To semaphore to the customer that a maison is more than just a place to pick up a monogram wallet, it helps if the building itself is jaw-droppingly attractive and the Sydney Maison certainly is chic. “But we don’t own the building, which means there are restrictions,” explains Ho. Even without these, sometimes the most arresting designs don’t get built. All the architecture models that didn’t make it are in the Vuitton head office, including one of shining metal rods by Zaha Hadid. “One day!” says Ho, wistfully. Do the challenges of preserving history lead to better stores? Not always. “While we’re not interested in destroying heritage buildings, our original concepts are usually better,” says McNulty, who adds that, sometimes, keeping the history can go too far. At the recently opened Milan Maison, he says, “there’s a really ugly mural on the wall. Really ugly. It has a preservation order on it so we built a wall in front of it, so some archaeologist in the future can come in and find it.”


There is no grander gesture than empty space, given retail rents are charged by the (astronomical) square metre and here is 59 sq m of glittering floor over which you must walk to reach the central altar of retailing. Walking directly ahead, you enter a ‘fast lane’ leading to what is known as the ‘hot zone’. Here’s where you find the bag that stars in the latest advertising campaign. “The bags that are the ‘fashion moment’ can always be seen from the entrance to the store,” says McNulty. But does one turn left or right? “We don’t want to control that,” he says. “We want to convey to the visitor that there are many things on offer; leather goods, travel, the men’s universe, the women’s universe.”


The aim is to attract a customer who knows exactly what to expect yet is also in search of novel retail entertainment. Uniform across all Vuitton stores is a colour palette of caramel and toffee, a reference to the checkerboard Damier canvas of 1888, which in turn led to Louis’s son, Georges, inventing the famous monogram canvas of 1896. And, rather as a cathedral has a smaller, perhaps more opulent, altar behind the main one – this only visible to those allowed to venture behind a parclose – so too does the Sydney Maison have its hidden treasure: literally, given the watch and jewellery sales area is tucked behind the ground floor’s central selling station. “The aim is to create a more intimate area, away from the flow,” Ho says.
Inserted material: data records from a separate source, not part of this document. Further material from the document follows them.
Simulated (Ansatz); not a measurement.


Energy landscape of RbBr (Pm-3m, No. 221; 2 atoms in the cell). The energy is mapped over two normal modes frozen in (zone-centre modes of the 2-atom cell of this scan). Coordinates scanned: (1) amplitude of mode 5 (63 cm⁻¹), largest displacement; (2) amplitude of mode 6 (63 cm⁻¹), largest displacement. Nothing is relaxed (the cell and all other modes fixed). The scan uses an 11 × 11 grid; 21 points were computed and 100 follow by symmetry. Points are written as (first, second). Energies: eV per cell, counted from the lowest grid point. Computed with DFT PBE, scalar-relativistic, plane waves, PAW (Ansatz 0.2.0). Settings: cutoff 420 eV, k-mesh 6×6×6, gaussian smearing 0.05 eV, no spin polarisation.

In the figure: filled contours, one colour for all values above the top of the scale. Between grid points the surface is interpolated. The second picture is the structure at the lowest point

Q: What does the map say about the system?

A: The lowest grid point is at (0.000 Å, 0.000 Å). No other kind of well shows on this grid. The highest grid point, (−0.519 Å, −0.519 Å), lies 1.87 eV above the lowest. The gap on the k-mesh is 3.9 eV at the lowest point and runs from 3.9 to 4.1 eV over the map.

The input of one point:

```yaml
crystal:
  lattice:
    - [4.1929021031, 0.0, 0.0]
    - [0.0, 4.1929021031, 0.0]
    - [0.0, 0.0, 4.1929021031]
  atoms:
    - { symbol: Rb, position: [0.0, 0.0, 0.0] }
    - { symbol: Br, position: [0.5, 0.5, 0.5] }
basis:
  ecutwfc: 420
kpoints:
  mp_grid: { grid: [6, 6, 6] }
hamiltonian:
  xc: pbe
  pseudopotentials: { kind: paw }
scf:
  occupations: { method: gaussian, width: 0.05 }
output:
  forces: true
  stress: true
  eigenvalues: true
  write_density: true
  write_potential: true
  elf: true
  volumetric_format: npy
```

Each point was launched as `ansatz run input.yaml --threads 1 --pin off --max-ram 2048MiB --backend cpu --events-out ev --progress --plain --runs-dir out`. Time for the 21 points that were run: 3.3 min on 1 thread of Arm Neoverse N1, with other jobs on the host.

In all retailing, the challenge is to encourage traffic to upper floors. That’s been somewhat easier since 1857, when the first commercial passenger elevator was installed in a New York City department store. Yet the Sydney Maison has just one customer lift. “It’s not necessary to have more,” McNulty says. “What tends to happen is that people walk around and discover the store by themselves, including taking the stairs. A sweeping staircase – all steel substructure and timber veneer – is visible centre-left as you enter the Maison, inviting you to mount a stairway to heaven – or more precisely menswear first and then, on the second floor, ‘women’s universe’ for fabulous fashion by Marc Jacobs.


As Gloria Swanson knew, one must be well lit. While the primary function of store lighting is to make sure you can see everything, at Vuitton, spotlights are trained on the hottest products just as kliegs were once directed on a movie star’s cheekbones. “Whenever we can bring natural light into the store, we do,” says McNulty, who adds that, despite a menu of lighting options, sales staff always choose the brightest setting. But in the ‘try rooms’ (this is Vuittonese for what you and I usually refer to as a fitting room), it is you who control the light, via a panel that allows you to check an outfit under the noonday sun, at twilight and by night.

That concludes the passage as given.